Kenya gets new guarantees to sell duty-free in UK marketThe United Kingdom market accounts for 43 pc of total exports of vegetables from Kenya as well as at least 9 pc of cut flowers.
Early this week, Kenya and the United Kingdom sealed a new agreement that guarantees continued duty-free access to the UK market for Kenyan exporters, especially those involved in cut flowers and fresh produce. It becomes effective from January 1st, 2021.
The agreement comes as the UK negotiates the final details of its exit from the European Union (EU), but Whitehall wants to ensure this provision remains in place to avoid trade disruptions with such countries as Kenya. It was clarified that the deal is a translation of the terms previously agreed between the EU and the East African Community (EAC) and includes clauses to allow other East African Community states to join in the future. Membership of the EAC is made up of Burundi, Kenya, Rwanda, South Sudan, Tanzania and Uganda.
The deal was signed in London on Tuesday by International Trade Minister Ranil Jayawardena and Kenya’s Cabinet Secretary for Trade, Minister Betty Maina. According to a release, top goods imports to the UK from Kenya last year were in tea, coffee and spices (£121 million, $162, 624,000); vegetables (£79 million, $106,176,000); and live trees and plants, mostly flowers (£54 million, $72,576,000).
UK International Trade Minister Ranil Jayawardena said this latest agreement is the sixth the UK has secured in Africa, covering 14 countries. He said, “I am delighted that today we have signed a trade agreement with Kenya. This deal makes sure businesses have the certainty they need to continue trading as they do now, supporting jobs and livelihoods in both our countries. Today’s agreement is also a first step towards a regional agreement with the East African Community, and I look forward to working with other members to secure an agreement to forge ever-closer trading ties.”

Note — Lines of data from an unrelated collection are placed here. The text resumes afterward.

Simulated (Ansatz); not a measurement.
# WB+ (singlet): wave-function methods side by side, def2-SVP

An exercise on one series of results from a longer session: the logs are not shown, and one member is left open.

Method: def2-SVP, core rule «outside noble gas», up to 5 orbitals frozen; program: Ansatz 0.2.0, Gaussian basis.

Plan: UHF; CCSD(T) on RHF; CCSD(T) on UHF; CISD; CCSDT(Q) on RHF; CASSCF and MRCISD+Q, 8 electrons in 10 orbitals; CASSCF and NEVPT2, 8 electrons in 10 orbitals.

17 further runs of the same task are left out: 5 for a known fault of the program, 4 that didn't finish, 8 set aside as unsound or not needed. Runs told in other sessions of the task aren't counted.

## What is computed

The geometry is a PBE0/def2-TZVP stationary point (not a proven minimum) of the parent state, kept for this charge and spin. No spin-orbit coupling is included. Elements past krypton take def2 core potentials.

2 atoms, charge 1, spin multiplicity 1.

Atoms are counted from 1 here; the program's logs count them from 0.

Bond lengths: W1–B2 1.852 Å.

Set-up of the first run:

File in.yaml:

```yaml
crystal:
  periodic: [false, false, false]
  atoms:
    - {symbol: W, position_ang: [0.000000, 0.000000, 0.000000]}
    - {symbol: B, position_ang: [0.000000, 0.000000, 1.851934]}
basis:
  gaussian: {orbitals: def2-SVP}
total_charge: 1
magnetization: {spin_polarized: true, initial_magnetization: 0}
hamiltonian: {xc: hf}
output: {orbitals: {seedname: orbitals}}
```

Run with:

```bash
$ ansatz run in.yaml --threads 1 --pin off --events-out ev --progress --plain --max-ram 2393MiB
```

The UK market accounts for 43 pc of total exports of vegetables from Kenya as well as at least 9% of cut flowers, and this agreement will support Kenyans working in these sectors by maintaining tariff-free market access to the UK. It will also benefit many of the approximately 2,500 UK businesses exporting goods to Kenya each year, including many UK suppliers of machinery, electronics and technical equipment, where continued tariff-free access will be guaranteed. As one of the largest economies in East Africa, Kenya is an important trading partner for the UK.